Thursday, 1 March 2012

from permission to intentionality?

I've been somewhat sidelined from blogging recently, but need to air one or two things, which I sense we need to grapple with more than appears to be the case.

I spent some time with the Eastern Baptist Association Ministers last week and really enjoyed my time among them - they're not so different to their Western counter-parts!  Much of the mealtime and coffee conversation revolved around the stuff I was talking about, although I tried to say too much in the first session, so suspect a lot was lost. However, one thing, I acme away from there thinking, is how much we need to move from simply permission giving to intentional empowerment.

'As Baptists, we don't need permission to do anything'. I've heard it, you've probably heard it. This may be true, but it has clearly been an issue for Anglicans. It has often been cited; one of the reasons Fresh Expressions has taken off, along with various other initiatives in their wake, is because of 'the permission of the Bishops'. The Baptist response is 'we don't need permission' and specifically in relation to FE 'we do these anyway'. So, my questions, at this point, are:

-  'If we don't need permission, why are we such conformist non-conformists?'
-  Are we actually experimenting (very much) with new patterns and forms anyway?

Last week, I was exploring Ephesians 4: 1-16. My take is this is, primarily, a 'local church' text. It's not usually sufficient for whoever the key leader is to simply say to the apostolic, prophetic, evangelistic types, 'you have my permission'. It either doesn't happen, or you get chaos! In other words, you still need leadership, but of a particular ilk.

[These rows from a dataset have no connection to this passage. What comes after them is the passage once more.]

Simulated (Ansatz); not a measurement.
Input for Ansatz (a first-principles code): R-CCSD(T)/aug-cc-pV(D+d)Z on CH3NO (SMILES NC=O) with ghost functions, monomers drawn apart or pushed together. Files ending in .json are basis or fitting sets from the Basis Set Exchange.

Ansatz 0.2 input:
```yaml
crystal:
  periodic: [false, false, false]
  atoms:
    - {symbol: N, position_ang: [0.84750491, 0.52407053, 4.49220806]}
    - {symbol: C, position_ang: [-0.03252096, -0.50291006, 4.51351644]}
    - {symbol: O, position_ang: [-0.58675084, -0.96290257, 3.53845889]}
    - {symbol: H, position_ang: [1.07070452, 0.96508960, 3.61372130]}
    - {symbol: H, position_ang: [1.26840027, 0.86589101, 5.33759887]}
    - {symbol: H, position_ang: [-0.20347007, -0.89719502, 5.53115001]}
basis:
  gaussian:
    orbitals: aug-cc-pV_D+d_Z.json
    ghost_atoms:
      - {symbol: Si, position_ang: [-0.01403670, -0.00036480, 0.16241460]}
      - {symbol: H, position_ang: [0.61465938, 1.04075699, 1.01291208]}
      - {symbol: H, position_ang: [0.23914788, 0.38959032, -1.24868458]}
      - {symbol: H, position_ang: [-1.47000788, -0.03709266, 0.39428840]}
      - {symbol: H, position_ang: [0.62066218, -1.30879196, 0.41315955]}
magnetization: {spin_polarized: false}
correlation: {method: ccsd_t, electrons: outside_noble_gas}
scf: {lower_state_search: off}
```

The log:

However, as we await the unfolding thinking of the Futures Group, we need to be careful and ensure we also embed such leadership in every strata of whatever structures we go for. Simply, saying 'you have our permission' will not cut it. We do need intentional empowerment - of regional ministry and local ministry. This only happens if we're clear about direction and outcomes. This needs more leadership than management.